Well, back again.
Only a few months ago, Ross and I were here in the blazing sun for Welsh National Opera's summer season by the sea. Now we're back for the first autumn season at this graceful holiday resort. It was chillier to be sure. The leaves on the trees were crimsons, oranges, citrus yellows and fawns. But it was good fun and a tonic to the system.
Before I get too far, though, I must report after my angst-ridden previous post that I now have an interview at last. This is for a job with Liverpool City Council working on their IT HelpDesk. If offered I shall take it but I have reservations. I'm not sure who who the client base is, what the range of support offered is and (most pertinently) whether or not the expected working hours are 24/7. But, hey, let's get the interview over with first, shall we?
So, the hotel. Well, we decided to drop a class from The Imperial where we have stayed previously and we stayed at the two star Esplanade. Now, I have to say immediately that the staff were very pleasant and the room was clean and the food was more than adequate. But (you were waiting for the but, weren't you) there were a couple of things that we noted. Firstly, the hotel was decked out with Christmas trimmings - tinsel, baubles and trees everywhere. Secondly, and this is probably the reason for the first, the clientele were (and there's no politically correct way of writing this) much more common.
And the operas? Well, the first was Mozart's Marriage of Figaro. I was
very surprised to realise that, during the course of this Journal, I have not once
attended a performance of this quintessential opera. Well, Thursday 30 October
changed that.
Let's be up front straight away. WNO is not a company on the crest of a wave at the moment. You have to go to Opera North for a company with that extra élan. WNO may have the edge with orchestral finesse and a chorus of depth and vigour but ON produce rounded performances so that, even if I disliked the Rusalka, I could not help admire the commitment. With WNO currently, I don't find my self actively disliking. But I don't find myself actively advocating either. Everything is reasonably OK but nothing is outstanding.
This Figaro, for example. Well, there were one or two good performances.
Christopher Purves' Count was very good value. As I noted in the summer, he is growing
in stature. Geraldine McGreevy as the Countess sounded stretched but then she shouldn't
have been singing a Flower Maiden in Parsifal in the same season. I quite liked
James Rutherford's Figaro. He gave all the right notes but he didn't really come over
the footlights. Natalie Christie gave by far and away the best performance of the
evening as Susanna. The rest of the performances were more than adequate.
I liked Rinaldo Alessandini's historically informed conducting. This new
term basically means Not as slow as performances in the 1950s but not always as
quick as the first reconstructed performances of the 1980s. The singers had time
to breathe and there was a dramatic pulse to the work. I liked the production's look.
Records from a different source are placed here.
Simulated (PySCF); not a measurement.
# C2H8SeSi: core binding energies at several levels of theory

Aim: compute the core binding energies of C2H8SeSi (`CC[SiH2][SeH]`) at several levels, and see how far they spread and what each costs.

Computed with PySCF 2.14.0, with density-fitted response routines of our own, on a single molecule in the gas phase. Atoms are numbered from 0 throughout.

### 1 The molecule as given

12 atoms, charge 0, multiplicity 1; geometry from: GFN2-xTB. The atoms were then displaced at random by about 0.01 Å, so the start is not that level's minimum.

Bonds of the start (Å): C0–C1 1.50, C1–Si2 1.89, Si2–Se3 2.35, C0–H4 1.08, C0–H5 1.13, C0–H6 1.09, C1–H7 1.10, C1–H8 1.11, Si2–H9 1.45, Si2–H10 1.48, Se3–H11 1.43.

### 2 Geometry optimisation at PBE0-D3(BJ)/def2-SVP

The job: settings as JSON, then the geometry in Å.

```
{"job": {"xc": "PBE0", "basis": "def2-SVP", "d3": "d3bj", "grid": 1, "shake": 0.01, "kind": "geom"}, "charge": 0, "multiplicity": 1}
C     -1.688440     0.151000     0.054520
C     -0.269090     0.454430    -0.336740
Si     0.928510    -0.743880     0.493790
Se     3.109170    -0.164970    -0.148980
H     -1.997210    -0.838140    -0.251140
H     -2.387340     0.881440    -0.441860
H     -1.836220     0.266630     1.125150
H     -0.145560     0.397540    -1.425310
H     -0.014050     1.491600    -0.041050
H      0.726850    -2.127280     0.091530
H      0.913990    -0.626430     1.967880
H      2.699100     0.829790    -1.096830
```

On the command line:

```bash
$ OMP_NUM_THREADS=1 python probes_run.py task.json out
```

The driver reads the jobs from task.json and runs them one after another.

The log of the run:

Some naughty anachronisms in a basically 18th Century setting (a hair drier in the
Countess's boudoir) but they were fun rather than distracting. I liked the way that
the women looked as thought they were grooming Cherubino to be the Count of the
future. I was not sure about the way the Countess was played as though she had
not matured from her days as Rosina in The Barber of Seville but it was an
interesting take.
What I did feel most definitely was that I had not experienced the pain of disillusionment quite so poignantly in this work quite so acutely in any previous visit to this work and, for that alone, I simply wanted to go out and hear it all over again very soon, preferably in English so that I could follow the text more closely. So, a good three star performance.
I enjoyed this performance of Verdi's Il trovatore more than the one we saw
at Covent Garden last year. It wasn't as vocally
alluring but David Rendall made a good fist of Manrico and Patricia Bardon was a
committed Azucena. Elena Lasovskaya had all the notes for Leonora. She was more assured
than Veronica Villarroel at Covent Garden so we weren't living in fear of the notes
cracking but then she didn't have Veronica's committed attack. Yuri Nechaev seemed
to have different views on tempi from the conductor, Julian Smith.
The production was dark and gloomy and lit by fire which was all very apt. It moved
at a great pace which was also apt. I probably had move enjoyment out of this evening
than I did out of Figaro which, although by far the greater work, is not
the simple unalloyed pleasure of great melodies in the service of an authentically
exciting tale. Another well merited three stars.
Ross and I have been to see no Wagner together since the disastrous
Flying Dutchman at the Coliseum in 1997.
I wondered if he'd get through all five and a half hours of it and he managed very well.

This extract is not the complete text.